Pathankot: Gunmen attack India air force base near Pakistan border

Four gunmen and at least two soldiers have been killed in an overnight attack on an Indian air force base near the Pakistani border, officials say.

Security forces say the operation to secure the Pathankot base is now over, after a battle lasting several hours.

The heavily-armed militants were dressed in Indian army uniforms.

The attack came days after the Indian and Pakistani leaders, Narendra Modi and Nawaz Sharif met in Lahore to launch a surprise peace initiative.

The whole of India’s Punjab state has been placed on alert.


The base is on the main highway leading to Indian-administered Kashmir.

Militant allegation

The gunmen drove a hijacked car when they launched the attack at 03:30 (22:00 GMT Friday).

They entered living quarters at the base, but were contained there and so were unable to cause any damage to military hardware, said air force spokeswoman Rochelle D’Silva.

On Saturday morning, fresh gunfire was heard and a helicopter seen firing at an area inside the base.

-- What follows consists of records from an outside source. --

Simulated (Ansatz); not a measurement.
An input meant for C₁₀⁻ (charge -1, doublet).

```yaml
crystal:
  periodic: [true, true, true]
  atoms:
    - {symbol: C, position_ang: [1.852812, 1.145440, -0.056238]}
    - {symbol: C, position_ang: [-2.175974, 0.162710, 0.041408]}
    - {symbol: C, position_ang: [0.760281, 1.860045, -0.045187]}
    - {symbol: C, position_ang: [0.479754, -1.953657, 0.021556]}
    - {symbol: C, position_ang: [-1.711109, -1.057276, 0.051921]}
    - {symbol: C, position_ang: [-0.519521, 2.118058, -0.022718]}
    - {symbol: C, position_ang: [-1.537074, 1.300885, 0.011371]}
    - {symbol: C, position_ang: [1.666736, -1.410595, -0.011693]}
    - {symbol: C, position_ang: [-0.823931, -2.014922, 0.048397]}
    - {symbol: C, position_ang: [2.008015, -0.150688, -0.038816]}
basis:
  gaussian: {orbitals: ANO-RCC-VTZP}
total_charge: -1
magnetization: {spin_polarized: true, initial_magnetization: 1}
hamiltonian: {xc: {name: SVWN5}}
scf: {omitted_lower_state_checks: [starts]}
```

The BBC’s Sanjoy Majumder in Delhi says it is not yet clear who the attackers were – but suspicion is already falling on Kashmiri militant groups based in Pakistan.

Some Indian security officials suggested the Islamist militant group Jaish-e-Mohammed was to blame.

India's Punjab state is on alert following the attack
India’s Punjab state is on alert following the attack

Security forces inspected the area around the base
Security forces inspected the area around the base

India says the group is backed by Pakistan, but Islamabad denies this.

In August seven people were killed in a similar attack when gunmen stormed a police station in nearby Gurdaspur district.

The three attackers in Gurdaspur were killed after a 12-hour standoff with police.

Pathankot air force base is about 430km (270 miles) north of the Indian capital, Delhi and is on the road linking Indian-administered Kashmir with the rest of the country.

Indian-administered Kashmir has seen a long-running insurgency against rule from Delhi, and Kashmir has been a flashpoint in relations between Pakistan and India for nearly 70 years since independence.